Butane and dive tanks getting old, U.S. firm says there is a way to prevent disaster

When a veteran diver was killed at Amigos del Mar in San Pedro Town while refueling an oxygen tank, it was an instant tragedy and many wondered if it could have been avoided.  Hector Duran’s death affected the lives of his colleagues and raised concerns about the lifespan of dive tanks as well as butane tanks used across the country. A couple of businessmen in California who heard of the San Pedro incident called News Five to say that there is technology that can be used to detect cracks, folds or other similar imperfections in cylinders. According to Mark Olguin, appropriating equipment such as a Visual Plus System can save lives.

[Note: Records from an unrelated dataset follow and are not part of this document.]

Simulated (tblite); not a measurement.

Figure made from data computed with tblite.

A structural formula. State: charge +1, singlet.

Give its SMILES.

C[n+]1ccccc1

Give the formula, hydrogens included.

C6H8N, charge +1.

Via phone: Mark Olguin, President, Advanced Inspection Technology 

“AIT supplies testing and inspection of equipment to help inspectors detect potentially dangerous cylinders and flaws in high pressure gas cylinder. We’ve been about for aobut fifteen years, since the beginning of 1998. We started really in the dive industry and we’re progressed through the other industries. We probably have about forty-five hundred of our units in service around the world that takes cylinders out of service before they get to the point of explosion like the one that unfortunately happened in Belize.”


Jose Sanchez

Steve Hindman

“Now tell me if you can a little about the equipment that you do use and how a tragedy can be avoided in the future?”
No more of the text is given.